Thitinan said he expected Pheu Thai – a party that held office before the 2014 military coup but is now in an uneasy alliance with MFP – to field prime ministerial candidates of their own.
If a Pheu Thai candidate won with the backing of conservative lawmakers, they may yet form a government that excluded Pita’s party altogether, he added.
“The conservative forces see Pita and MFP as a threat to be put down,” he said. “I would not be surprised, along these lines, that they would do the same thing to prevent MFP from even being in the government.”
Pheu Thai secretary-general Prasert Jantararuangtong told reporters that the party would meet with MFP on Friday evening to discuss the strategy for the next ballot.
“ABUSE OF POWER”
Pita rode a wave of support that saw voters emphatically reject almost a decade of army-backed rule under Prayut Chan-o-cha, who took power in the 2014 coup.
But the MFP’s reformist agenda has drawn strident objections from conservative supporters of the country’s establishment, particularly plans to shake up the outsized economic role of powerful business monopolies.
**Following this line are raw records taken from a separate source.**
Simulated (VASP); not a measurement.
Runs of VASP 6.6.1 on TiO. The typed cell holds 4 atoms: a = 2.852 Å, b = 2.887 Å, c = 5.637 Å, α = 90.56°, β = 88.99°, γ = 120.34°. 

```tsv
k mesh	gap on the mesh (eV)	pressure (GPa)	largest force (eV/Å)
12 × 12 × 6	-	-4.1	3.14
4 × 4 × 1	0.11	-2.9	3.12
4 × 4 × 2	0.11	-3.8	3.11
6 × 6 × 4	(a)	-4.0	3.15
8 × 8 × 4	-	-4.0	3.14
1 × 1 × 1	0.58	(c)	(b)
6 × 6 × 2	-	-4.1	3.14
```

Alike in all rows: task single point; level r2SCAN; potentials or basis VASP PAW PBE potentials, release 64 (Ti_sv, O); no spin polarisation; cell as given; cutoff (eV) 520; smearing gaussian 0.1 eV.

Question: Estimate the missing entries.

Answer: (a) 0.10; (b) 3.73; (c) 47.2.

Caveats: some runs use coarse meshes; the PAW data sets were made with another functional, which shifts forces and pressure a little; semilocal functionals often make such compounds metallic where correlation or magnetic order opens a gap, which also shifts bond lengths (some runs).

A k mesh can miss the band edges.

On Wednesday, the electoral commission recommended Pita’s suspension from parliament over allegations he broke campaign rules – a move the MFP branded as an “abuse of power”.
The recommendation followed a probe into Pita’s ownership of shares in a media company, prohibited under Thai law.
The station has not broadcast since 2007, and Pita has said the shares were inherited from his father.
MFP was the only party that campaigned on tackling the thorny issue of the royal defamation laws, but that too landed it in trouble.
The Constitutional Court accepted a case alleging that the promise amounts to attempting to “overthrow” the constitutional monarchy.
The party has two weeks to present their defence.